Monday, August 22, 2016

CAST 2016 - Presenting, Learning, Enjoying


Last fall I learned about AST for the first time.  That's AST - The Association for Software Testing.  Prior to this I haven't spent a lot of time involved with professional organizations, mostly because they haven't seemed very aligned with my professional interests.  I was with ASQ for a little while.  I learned a lot from ASQ and my time with them but for the most part they weren't focusing in the areas that I was and they were just too formal for me to relate to them well. 

AST is a little different.  They do have conversations about things that I consider pertinent.  Whereas ASQ is at the very formal end of software testing when it talks about testing at all, AST is having the conversations that I'm interested in.  Like, how to make exploratory testing safe and relevant.  Or, how much automation to really do and how to do it.  Or is Test Manager a dying title.  Relevant enough that this year I asked to speak for them.  I didn't make the first cut but I was brought in as a backup when another speaker had to bow out.  

I had been working on a talk for a little bit that had as its core intent making testers understand Agile better, understand their place in it and what it can do for them.  With this information in their toolkit, when it comes time to iterate the process and make it better, (something core to the agile ideal) they can change the system in a way that makes more sense for testing and therefore quality.  

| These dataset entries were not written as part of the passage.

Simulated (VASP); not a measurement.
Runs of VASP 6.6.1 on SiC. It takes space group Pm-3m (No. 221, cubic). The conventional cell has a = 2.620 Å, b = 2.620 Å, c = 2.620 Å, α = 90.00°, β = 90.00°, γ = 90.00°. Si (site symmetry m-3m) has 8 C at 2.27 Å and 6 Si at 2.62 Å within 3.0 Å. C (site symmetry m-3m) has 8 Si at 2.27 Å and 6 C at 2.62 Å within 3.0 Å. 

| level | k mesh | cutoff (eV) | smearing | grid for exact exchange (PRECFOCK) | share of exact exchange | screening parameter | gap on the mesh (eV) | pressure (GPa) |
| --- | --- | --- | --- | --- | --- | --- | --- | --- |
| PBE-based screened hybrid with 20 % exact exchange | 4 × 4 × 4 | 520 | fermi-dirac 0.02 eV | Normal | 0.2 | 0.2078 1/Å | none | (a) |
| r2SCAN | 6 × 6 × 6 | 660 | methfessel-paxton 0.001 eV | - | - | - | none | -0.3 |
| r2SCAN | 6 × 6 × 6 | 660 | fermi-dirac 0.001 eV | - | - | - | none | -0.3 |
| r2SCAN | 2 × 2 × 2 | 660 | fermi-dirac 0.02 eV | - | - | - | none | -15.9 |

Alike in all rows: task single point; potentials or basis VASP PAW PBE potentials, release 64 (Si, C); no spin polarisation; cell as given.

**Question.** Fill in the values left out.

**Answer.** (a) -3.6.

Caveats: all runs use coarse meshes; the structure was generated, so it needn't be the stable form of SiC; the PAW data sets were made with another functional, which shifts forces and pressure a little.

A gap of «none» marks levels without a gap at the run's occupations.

I thought that there would be a little bit of fun in walking through a list of reasons of how agile is good for testers.   When I started my process I arbitrarily picked the number 23 as the number of reasons that I would have.  Upon reflection, partially for timing in a 40 minute presentation and partially because 23 was a daunting number, I settled on 17 reasons.  In the end I didn't have a lot of trouble coming up with 17 reasons and could have done 23 if I had to. 

In the last session of the conference I still managed to get 35 people into a room to listen to me talk about agile and the reasons why it's good for testers.  I do recommend that you NOT assume that the schedule from day 2 to day 3 of the conference you're attending is the same just because it looks the same.  I thought I was 10 minutes early for my talk, time to get setup and relax, but rather I was 5 minutes late.  The crowd was pretty tolerant though.  The talk went well.  This was my first conference, both attending and speaking and the talks weren't that much more stressful than a meetup talk.

Because, I believe, I said that I was happy to facilitate and did have some experience, I received the honour of facilitating 3 talks at the conference as well.   This was made even more interesting by the k-card conference facilitation system, which I learned on the fly at the conference.   After seeing a couple of sessions operate with the cards I was totally on board with the concept and was all prepared to facilitate the hell out of my first session. Facilitating at a CAST conference means getting up at the start, giving a brief introduction for the speaker, dealing with any issues and then sitting down until the end unless there are crowd necessary interruptions.  Anne-Marie Charrett was my first speaker.  Anne-Marie, the self-titled Maverick Tester, came and and told me that things had gone awry.  Her newly acquired laptop couldn't perform and she was going to hold a discussion group sort of thing instead.  I said, 'no problem.'  We never touched the k-cards and had a hour long discussion about trust, what it means, how to gain it and how to lose it.  It was one of the high points of the conference for me.  Anne-Marie also gave a good keynote about whether the idea of 'Test Manager' was dead. 


The next day I was completely floored by a presentation called, hmm, Neurodiversity in Software Development (i think) by Sallyann Freudenberg.  It was astoundingly riveting and fascinating.  Never before had I seen the case for including a neuro diverse group of people on your team put so well.  So many things to think about there.  The rest of my day on day two was spoken for.  I facilitated two more discussions, one on implementation of exploratory testing and one on lessons learned in 25 years of being a rockstar in testing.  They both went well and the facilitation wasn't particularly challenging.  Well, in the latter I had to track people who were voting on songs to indicate they were Canadian artists.  But that just made it more fun. 

Last session of the last day fell to myself.  I took the session before off to review my notes.  Not sure it made a large difference.  I was ready, and as I said above, I was late.   I went into the auditorium 10 minutes early, something I'd been doing all day because of facilitation.  Only this time there were 22 people sitting there already.  I made a joke about keeners and was told that I was actually 5 minutes late.  And they were right.  I was embarrassed, so I got set up as quickly as I could and got started, without my facilitator (who was also late).  I sailed through my presentation, barely looking at my notes.  Everything went very well.  As far as I can tell, I do OK as a presenter.  I could have slowed down some but I didn't so that I could make sure I got through all 17 of my reasons.  I was worried about the late start.  It wasn't a problem at all though and I finished a couple of minutes early.  There were some good questions.  Enough people had filtered in that I had 35 total attendees.  Given that there were four presentations going and it was the last presentation of the conference, I was pretty happy with the outcome. 

Link to the slides - 17 Reasons Why Agile is Good for Testers

I will go to a conference again.  I will probably speak again as well.